Friday 12 February 2016

UNESCO recognizes the Aleppo Codex as a world treasure

Fragment of the Aleppo Codex containing verses from Exodus 8 recently was brought to Israel. (Photo credit: Yad Ben-Zvi Institute)

As reported by Jewish Telegraphic Agency, February 9, 2016 (link in original):

The Aleppo Codex — believed to be the world’s oldest surviving copy of the Hebrew Bible — has been officially recognized as a treasured item by the United Nations Educational Scientific and Cultural Organization.

The codex, which is on permanent display at the Israel Museum in Jerusalem, will be listed in UNESCO’s International Memory of the World Register, Haaretz reported Tuesday.

UNESCO officially recognized the codex on Monday, according to Haaretz, deciding it belongs in its registry of 300 items and collections from all over the world. The registry already includes two other items from Israel: the Israel Museum’s Rothschild Miscellany, a collection of illustrated 15th-century manuscripts, and the Pages of Testimony at the Yad Vashem Holocaust Museum, which documents the names and stories of Holocaust victims.

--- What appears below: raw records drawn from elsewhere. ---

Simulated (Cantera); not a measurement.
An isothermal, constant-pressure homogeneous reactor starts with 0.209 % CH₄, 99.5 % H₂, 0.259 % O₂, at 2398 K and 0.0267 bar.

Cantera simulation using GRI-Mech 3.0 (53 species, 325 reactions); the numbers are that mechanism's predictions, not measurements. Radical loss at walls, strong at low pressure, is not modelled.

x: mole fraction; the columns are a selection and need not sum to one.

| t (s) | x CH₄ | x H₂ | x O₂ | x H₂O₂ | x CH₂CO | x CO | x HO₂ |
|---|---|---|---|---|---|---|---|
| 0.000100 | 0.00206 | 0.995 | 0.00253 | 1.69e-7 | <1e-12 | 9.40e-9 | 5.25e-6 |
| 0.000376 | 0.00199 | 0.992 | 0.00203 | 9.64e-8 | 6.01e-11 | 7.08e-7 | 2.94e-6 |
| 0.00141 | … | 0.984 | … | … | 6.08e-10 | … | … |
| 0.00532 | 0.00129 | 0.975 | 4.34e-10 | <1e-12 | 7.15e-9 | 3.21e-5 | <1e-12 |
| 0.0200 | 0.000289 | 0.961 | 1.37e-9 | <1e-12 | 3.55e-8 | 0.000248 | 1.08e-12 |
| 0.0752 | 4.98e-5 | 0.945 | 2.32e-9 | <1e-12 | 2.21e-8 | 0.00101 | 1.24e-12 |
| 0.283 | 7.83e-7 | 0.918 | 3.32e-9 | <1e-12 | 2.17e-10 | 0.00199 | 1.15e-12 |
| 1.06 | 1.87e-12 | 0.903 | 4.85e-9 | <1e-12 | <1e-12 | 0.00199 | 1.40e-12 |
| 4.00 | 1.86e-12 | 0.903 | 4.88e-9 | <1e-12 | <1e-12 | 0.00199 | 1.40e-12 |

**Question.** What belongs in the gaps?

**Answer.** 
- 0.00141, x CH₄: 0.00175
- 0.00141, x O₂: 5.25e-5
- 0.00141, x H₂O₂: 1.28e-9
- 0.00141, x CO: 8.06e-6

Written in northern Israel around 930 CE, the codex has a storied and transient history. It was smuggled into Israel from Syria 60 years ago, and since then 200 of the original 500 pages have mysteriously disappeared.

An award-winning 2013 book — “The Aleppo Codex: In Pursuit of One of the World’s Most Coveted, Sacred and Mysterious Books” — chronicles its history.

According to Haaretz, 7,200 pages of Isaac Newton’s papers, which are stored in Israel’s National Library in Jerusalem, was also added to the UNESCO registry this week.
And this item, reported by Jewish Telegraphic Agency, July 12, 1976:

JERUSALEM (Jul. 11)

A facsimile edition of the oldest known manuscript of the Hebrew Bible — the Aleppo Codex — was published by the Hebrew University last week. It is the fruit of 20 years’ work by a team of Hebrew University scholars, headed by Prof. Moshe Goshen Gottstein. The 500-page red and blue leather-bound facsimiles will sell for $400 apiece.

The Aleppo Codex was first published in about 900 AD in Tiberias by Aharon Ben Asher, a master of the textual tradition. By the end of the 11th century, the manuscript had been carried off from Jerusalem to Cairo. But it was subsequently transferred to Aleppo, Syria where it remained in the possession of the Jewish community. During Israel’s War for Independence in 1948, the Syrians tried to burn the Biblical treasure, but 600 of the 800 pages were saved.

The manuscript was smuggled out of Syria in 1956 and delivered to President Yitzhak Ben Zvi of Israel for safe-keeping. It is now at the Ben Zvi Institute in Jerusalem. Most of the Pentateuch is among the lost portion. The manuscript begins with Deuteronomy, Chapt. 28, Verse 17. It includes the books of Joshua, Judges and Samuel but Kings I is missing and only parts of Kings 2 have been preserved. The books of Isaiah and Ezekial are complete, but only parts of Jeremiah are preserved. Most of the minor prophets, the Book of Psalms and Chronicles are also preserved.